Mirror of Justice

A blog dedicated to the development of Catholic legal theory.
Affiliated with the Program on Church, State & Society at Notre Dame Law School.

Tuesday, August 19, 2014

The Declaratory Theory of Law, Today and Yesterday

Two items--one new and one old--on the declaratory theory of law, whose absurdity seems to be taken for granted in our own day.

First, a very rich and subtle paper by Alan Beever, The Declaratory Theory of Law, 33 Oxford Journal of Legal Studies 421 (2013). Here is the abstract:

This article examines the declaratory theory of law and defends it from the most prominent modern attack on it. It explains that the real declaratory theory is not the caricature of it criticized in modern writing and that, in fact, the theory properly understood is remarkably close to the position adopted by some of the theory’s most notable opponents. The article further examines the common law’s continuing commitment to the declaratory theory, a commitment that remains strong despite the considerable hostility of the academy. It explains that this commitment reflects the nature of the common law.

And from the paper:

[John Hamilton] Baker [in his volume, An Introduction to English Legal History] utilizes an example to illustrate his analysis of the declaratory theory as it relates to equity. This ′stock example′ is that of a debtor who gave a creditor a sealed bond, who later repaid the money, but did not make sure that the bond was cancelled. Imagine that A borrowed money from B and gave B formal written evidence of this debt, later repaid that money, but did not cancel the document that he had given B. In these circumstances, the common law courts treated the bond as irrefutable proof that the debt still existed. Hence, even if A could prove that he had repaid the debt, the common law courts held such evidence to be irrelevant. This is where the Court of Chancery stepped in, ensuring that the debtor did not have to pay twice, thus altering the outcome that the common law alone would have produced. How can this be understood as fulfilling the law?

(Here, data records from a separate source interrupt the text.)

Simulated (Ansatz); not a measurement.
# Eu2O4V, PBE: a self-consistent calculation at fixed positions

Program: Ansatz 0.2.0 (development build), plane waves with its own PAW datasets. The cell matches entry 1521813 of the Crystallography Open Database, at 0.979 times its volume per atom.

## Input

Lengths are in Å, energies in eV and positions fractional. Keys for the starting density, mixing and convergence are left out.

As Baker argues, ′it was not that the common law held that a debt was due twice ... such [a] proposition ... would have been dismissed as absurd′. In other words, it was a principle of the common law that debts must be paid only once, or rather that a (once) paid debt no longer exists. However, the common law was unable to enforce its own principle, because it also insisted on a high degree of certainty that meant that written deeds trumped oral evidence no matter how probative the latter was. Hence, equity fulfilled the common law by producing the result that the common law would have produced were its rules of evidence less pedantic. It did so, not by maintaining that the debt had been paid and so no obligation existed. That would have involved too direct a confrontation with the common law. Instead, it insisted that, though the obligation existed, it would be unconscionable for the creditor to enforce it.

Here, then, we see equity being applied in order to produce the results called for by the principles of the common law, where the common law was unable to achieve those results because of some impediment. Though the creation of this equitable rule changed the positive law, it did so in accordance with the principles of that law and in that sense preserved and fulfilled the law. It was surely in this sense that the medieval councillors and chancellors believed that they were declaring what the law already was. Of course, they were aware that they were altering the positive law. They knew that but for their judgments B could enforce the debt and that it was their judgments that prevented that from happening. They knew that this amounted to a change in what is now called the law. In fact, they made their judgments quite self-consciously in order to produce that change. But they believed that they did so in accordance with the principles of the law. To repeat Baker′s words, ′They were reinforcing the law by making sure that justice was done in cases where shortcomings in the regular procedure, or human failings, were hindering its attainment by due process. They came not to destroy the law, but to fulfil it.′

Second, this review of an interesting looking volume on Lord Coke by Elio A. Gallego Garcia, Common Law: El Pensamiento Politico Y Juridico De Sir Edward Coke. From the review:

As Gallego puts it, every conception of the law is defined by three great questions: is the law the product of the will or of the reason? Do we recognize or not a natural law superior to any human law? And finally, what role has custom in relation to the positive law? Coke’s vision of the law is extremely relevant to our days. We have grown used to judges who reinterpret laws in the most curious ways, typically in accordance with their own views of the good rather than the language of the law before them.

This spectacle seems unstoppable, in the United States at least. But Coke, a person who devoted his whole life to the law, tells us something completely different. Law is not something we construct: it already exists. We receive it, we discover it, and we declare it. Judges cannot reshape it, doing violence on it to make it fit the latest sociological fashion. The attempt resembles more the old sophists who were good at distorting reality but unable to found a just society.

From this perspective, we can better understand a sentence of Coke’s that was important in igniting Gallego’s interest in him. It says: “Reason and authority are the two brightest lights of the world.”